DESC:FIELD
The present disclosure relates to a textile coating composition and a process for its preparation. Particularly, the present disclosure relates to a coating composition for a textile substrate made of natural fibers.
DEFINITIONS
As used in the present disclosure, the following terms are generally intended to have the meaning as set forth below, except to the extent that the context in which they are used indicates otherwise.
Textile refers to flexible materials made of natural or synthetic fibers. The textiles are made by creating an interlocking bundle of yarns or threads, which are produced by spinning raw fibers into long and twisted lengths. Textiles are then formed by weaving, knitting, crocheting, knotting, tatting, felting, bonding, or braiding these yarns together.
Reactive dye refers to a class of dyes that can react with a fiber to form a covalent bond, by forming a permanent attachment to the fiber. These dyes become part of the fiber, leading to outstanding colour fastness.

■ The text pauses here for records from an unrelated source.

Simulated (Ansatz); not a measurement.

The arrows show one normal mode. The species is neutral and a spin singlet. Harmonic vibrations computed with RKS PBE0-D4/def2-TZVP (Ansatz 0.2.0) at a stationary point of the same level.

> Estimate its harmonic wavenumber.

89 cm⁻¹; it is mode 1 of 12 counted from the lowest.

Natural fibers refer to fibers obtained from the processing of natural products such as cotton, silk, wool, jute, and the like.
Dendrimers refer to nano-sized, radially symmetric molecules with a well-defined, homogeneous, and monodisperse structure that has a typically symmetric core, an inner shell, and an outer shell. Dendrimers are also known as dendritic polymers.
BACKGROUND
The background information hereinbelow relates to the present disclosure but is not necessarily prior art.
Textiles are an integral part of daily life, used in various forms such as clothing, bags, baskets, upholstered furnishings, window shades, towels, coverings for tables, beds, and the like. The textiles are generally coloured by using dyeing and printing techniques. The traditional method of printing involves screen printing, which is being replaced by digital printing and inkjet printing which is widely adapted in textile printing that uses reactive dyes.
The printing technique varies based on the textile substrate and the suitable dye. The dye is required to have certain properties such as the need to be absorbed/bound on the textile layer, should have uniform distribution, remain for a prolonged period of time, and the like. Uneven distribution, absorption of dye lead to the performance issues of the textile/fabric such as diminished colour, ink bleed, and the like.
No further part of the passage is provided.